Bhubaneswar, Feb 28:

Small and medium downstream industries, as part of the total value chain in steel making process, are subject to many challenges and  are on the verge of closure, thereby affecting the overall steel production in the country, said experts at the second edition of the ‘Minerals and Metal Conclave’ here on Friday.

Pelletisation of iron ore fines that transform fine iron ore concentrate into pellets suitable to feed blast furnace plants to produce steel has been confronting many challenges.

“Requirement of heavy investment to set up a palletisation plant, change in Government policies not conducive for beneficiation and agglomeration of iron ore fines, lower off-take of pallets from the mega steel plants, scarcity of quality ore and pellets made out of low-grade ores, high input, capital and logistics costs has made the existence of industries in the sector unviable,” said ND Rao, MD, Brahmani River Pellets Ltd (BRPL).
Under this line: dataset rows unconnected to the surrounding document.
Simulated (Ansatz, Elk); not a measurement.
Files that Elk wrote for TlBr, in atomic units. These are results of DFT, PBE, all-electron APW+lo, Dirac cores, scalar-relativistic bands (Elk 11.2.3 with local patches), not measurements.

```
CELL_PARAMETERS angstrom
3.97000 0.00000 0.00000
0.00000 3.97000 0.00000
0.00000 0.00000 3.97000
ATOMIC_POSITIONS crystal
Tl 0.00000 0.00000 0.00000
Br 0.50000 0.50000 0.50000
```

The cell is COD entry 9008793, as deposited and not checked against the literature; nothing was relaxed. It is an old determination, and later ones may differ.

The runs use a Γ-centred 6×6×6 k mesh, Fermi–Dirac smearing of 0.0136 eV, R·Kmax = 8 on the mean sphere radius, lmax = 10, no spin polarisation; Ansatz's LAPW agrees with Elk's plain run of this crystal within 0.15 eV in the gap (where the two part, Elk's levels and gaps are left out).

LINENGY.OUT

Sponge iron plants, an important segment of the Indian steel industry, are also passing through what is perhaps the worst crisis in the sector. It is subject to challenges like threat from imports of the steel melting scraps, threats from Imports of DRI / HBI, and environmental pollution especially in case of coal-based sponge iron plants, which are highly energy intensive and leads to higher carbon load on climate, he said.

“Sponge iron industry which saw an uptrend fuelled by increasing demand of steel in the country, has almost stagnated since 2009 due to several reasons like de-acceleration in the steel demand, restricted availability of vital inputs like iron ore, non coking coal, natural gas and environmental related issues,”D P Deshpande, MD, Tata Sponge Iron Ltd, said.

“With steel demand set to reach a whooping 200 million tons per annum (MTPAs) by 2025, production of iron ore has to be in tandem to meet the requirement of the country,”Manikant Naik, Chief Resident Executive, Tata Steel Ltd said. “The mining mess in the country, particularly in Odisha has taken a toll on the iron ore production,” he added.

“For the last 3 years from 2010-11 to 2012-13, mining activities havealmost came to a standtstill, resulting in decrease in iron ore production,” Naik added.

Available data as per Indian Bureau of Mines (IBM) Mineral yearbooks show that while iron ore production in the country was 80.8 MT in 2000-01, it  increased to 219 MT in 2008-09, recording around 173% growth in output.

“Our iron ore resources are finite and we should try through all possible technological and R&D inputs to put more and more iron ore fines to use, leaving practically no wastes, even partly utilizing the slimes of washing plants, after due processing,” he further said.

“At the same time, there is a visible threat to the Indian steel industry as the export of iron ore has seen an uptick since 2000 and there should be some constraints on export of this vital commodity by the Government,” he added.

Speaking on the occasion Senior Vice President, JSPL G S Mittal said, “State-controlled miners like Odisha Mining Corporation [OMC] should ramp up production of iron ore, a key ingredient in the manufacture of steel.”

“But to achieve this, the process for regulatory clearances like Environmental Clearance [EC], Forest clearance and sanction of ML/PL to lessees should be made faster. An inter-ministerial committee should provide single window clearances for steel-based projects,” he said.

“Long-term mineral (Iron Ore) linkage to steel industries should be made, be it for 2 or 3 bulk buyers or 40-50 small and medium buyers,” MD OMC Saswat Mishra said.

The Government has to take a call on the pricing of iron ores to make it viable for larger steel manufacturing industries to source the RM from the mining companies in the state, he went on to add.